Introduction

As PIG-2397 pointed out, Pig is slower than Hive for some types of queries. In this doc, we simplify those queries and identify the bottlenecks of Pig's performance, and then we propose some possible optimization.

Environment Setup

Hadoop 1.0, Pig trunk, Hive trunk
TPC-H 1GB data
one EC2 large instance
1GB DFS block size (to enforce 1 map task), 1 reducer

Order-By Issues

Description

Currently Pig implements Order-By strictly by first using a MR job to sample the data before sorting. The sampling job can result in poor performance for two reasons:

it currently forces its previous pipelines to finish before it, which is likely to incur an extra job (PIG 2661);
for small data set, the Order-By is implemented with one reducer, where the sampling is not useful at all (PIG-483).

Queries

Pig

LineItems = LOAD '$input/lineitem' USING PigStorage('|') AS (orderkey:int, partkey, suppkey, linenumber, quantity, extendedprice, discount, tax, returnflag, linestatus, shipdate, commitdate, receiptdate, shipinstruct, shipmode, comment);

Result = Order LineItems by orderkey; 

STORE Result INTO '$output/OrderBy';

Hive

DROP TABLE lineitem;
DROP TABLE OrderBy;

-- create tables and load data
Create external table lineitem (L_ORDERKEY INT, L_PARTKEY INT, L_SUPPKEY INT, L_LINENUMBER INT, L_QUANTITY DOUBLE, L_EXTENDEDPRICE DOUBLE, L_DISCOUNT DOUBLE, L_TAX DOUBLE, L_RETURNFLAG STRING, L_LINESTATUS STRING, L_SHIPDATE STRING, L_COMMITDATE STRING, L_RECEIPTDATE STRING, L_SHIPINSTRUCT STRING, L_SHIPMODE STRING, L_COMMENT STRING) ROW FORMAT DELIMITED FIELDS TERMINATED BY '|' STORED AS TEXTFILE LOCATION '/tpch/1G/lineitem';

CREATE TABLE OrderBy (L_ORDERKEY INT, L_PARTKEY INT, L_SUPPKEY INT, L_LINENUMBER INT, L_QUANTITY DOUBLE, L_EXTENDEDPRICE DOUBLE, L_DISCOUNT DOUBLE, L_TAX DOUBLE, L_RETURNFLAG STRING, L_LINESTATUS STRING, L_SHIPDATE STRING, L_COMMITDATE STRING, L_RECEIPTDATE STRING, L_SHIPINSTRUCT STRING, L_SHIPMODE STRING, L_COMMENT STRING) ROW FORMAT DELIMITED FIELDS TERMINATED BY '|' STORED AS TEXTFILE;

-- the query
explain INSERT OVERWRITE TABLE OrderBy 
SELECT 
  * 
FROM 
  lineitem
Order By L_ORDERKEY;

Result

Proposal

As shown in the result, Pig uses three jobs for the order-by. The first job is the pipeline before the orderby, which is a LOAD and FOREACH in this query. The second job is the sampling. As mentioned in the jira, the sampling job should be dropped if #reducer has been set or estimated to one. Also, the previous pipeline should be merged into both the sampling job and the order-by job instead of being forced to finish in advance.

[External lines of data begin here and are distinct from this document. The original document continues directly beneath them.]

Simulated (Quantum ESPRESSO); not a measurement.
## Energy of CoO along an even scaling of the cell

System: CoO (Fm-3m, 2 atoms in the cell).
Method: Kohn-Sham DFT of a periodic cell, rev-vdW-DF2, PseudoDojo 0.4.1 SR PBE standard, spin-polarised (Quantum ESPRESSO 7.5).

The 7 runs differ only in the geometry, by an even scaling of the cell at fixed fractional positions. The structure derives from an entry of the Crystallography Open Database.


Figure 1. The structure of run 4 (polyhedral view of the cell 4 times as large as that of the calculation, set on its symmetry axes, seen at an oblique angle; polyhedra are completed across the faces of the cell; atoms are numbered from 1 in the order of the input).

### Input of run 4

But note that Hive doesn't support total ordering sort. Therefore, Hive always uses one reducer for the Order-By, thus it doesn't have the issues Pig faces.

Join Followed by Group on Same Keys

Description

Join followed by Group-By on the same keys is a common use case in TPC-H (at least four queries). Currently Pig compiles them into two separate queries and is unaware of the common keys between these two operators. Therefore, even though the data has been partitioned by the Join, it will be re-partitioned by the Group-By. Usually the output of Join involves huge amount of data, so the performance of current implementation is undesirable.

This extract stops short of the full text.